A bit of background: Melinda posted about this, in an indirect way, which got me thinking. And Silvina Day is struggling with her authentic vision which got me thinking some more. I was reading How to Survive and Prosper as an Artist the other night, and had to read and re-read a short passage on "validation" of one's work, because it struck me so. Then, I was visiting Martha Marshall's blog, and read her excellent posts "It's Your Art, not your Soul" and the earlier "Fear of Rejection." The comments there are important to read too, filled with real experience, and wisdom.
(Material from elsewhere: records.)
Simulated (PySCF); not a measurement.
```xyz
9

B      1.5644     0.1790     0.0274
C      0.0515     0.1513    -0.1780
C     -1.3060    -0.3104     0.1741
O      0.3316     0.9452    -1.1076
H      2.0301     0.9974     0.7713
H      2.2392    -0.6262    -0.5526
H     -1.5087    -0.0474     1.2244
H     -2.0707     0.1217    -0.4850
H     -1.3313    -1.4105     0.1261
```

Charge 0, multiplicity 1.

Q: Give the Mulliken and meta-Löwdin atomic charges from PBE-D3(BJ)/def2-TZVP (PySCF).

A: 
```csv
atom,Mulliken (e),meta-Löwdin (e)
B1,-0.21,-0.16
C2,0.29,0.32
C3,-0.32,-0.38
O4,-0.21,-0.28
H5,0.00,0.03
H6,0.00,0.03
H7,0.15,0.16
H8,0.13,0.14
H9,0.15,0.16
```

I'll reproduce my own contribution to those comments:
...but I had more to say on the topic than I had the nerve to post on someone else's blog:Can a non-fine-artist chime in on this one? I’m forced by my field to have a different perspective. As a graphic designer, I create work to fit a client’s parameters. If it’s rejected, it’s basically because I didn’t meet the client’s
needs. Sometimes this happens, when I just know that the work I made is excellent in every way — design, concept, execution (it’s a work of art, man!)… but if I put a Ronald McDonald in front of an exec from Walt Disney, he’s not gonna buy it, no matter how good an idea it is: it doesn’t fit him. That doesn’t make the work less than great — because the client isn’t the determinant of the objective success of the work. But then, neither are my peers.I’ve seen Martha [Marshall] and Bob Cornelus refer to Art & Fear, which I don’t have, but a quote appears in “How to Survive and Prosper as an Artist”:
"…courting approval, even that of peers, puts a dangerous amount of power in the hands of the audience. Worse yet, the audience is seldom in a position to grant (or withhold) approval on the one issue that really counts—namely, whether or not you’re making progress in your work."–Bayles & Orland, Art & Fear 1993, p.47
Unlike my design work, when I create "art that nobody asked for," I put it out for people (anyone) to take it or leave it. If they leave it, I know that that piece didn't meet the viewer's needs -- for that person, at that time. We respond to art at a very visceral, pre-conscious level, choosing to love work that fills a hole in our psyche -- much like we choose mates. We meet hundreds, maybe thousands of potential mates, but are attracted to only one or two at a gut, "this person completes me," level. Showing work is like speed dating between the art and the viewer: it clicks or not, but it has a lot more to do with the psychology of the viewer than whether or not the art is "valid."
The circumstances remind me of something profound that I heard; There was a movie made about this nun -- Susan Sarandon plays the nun, who works with prisoners on death row. In a documentary I saw, the (real) nun was asked why she worked with these killers. She said [paraphrasing] "People are more ... than the worst thing they've done in their lives."
Art is like that: "a discrete act, in a finite space and time." It isn't your whole life, it isn't all of you, no matter how much you pour into it, there's more of you left over that isn't in the artwork. So, rejection of a piece, or a body of work, or your whole career, isn't rejection of you. It can't be. You are always more than the best thing you've ever done in your life.
Validation of your work must spring from your own feeling of rightness and authenticity about your work. In design, I've had to defend my work, and validate it for others — "Why did you choose blue? What's this line for?" This has taught me to be conscious of my choices, and to be articulate about what is and isn't there. But, it's also made me sure that my work was what it was for one very good reason: because that's how I did it. And no one can take that away.
Don't let anyone take your work away from you by making you doubt it.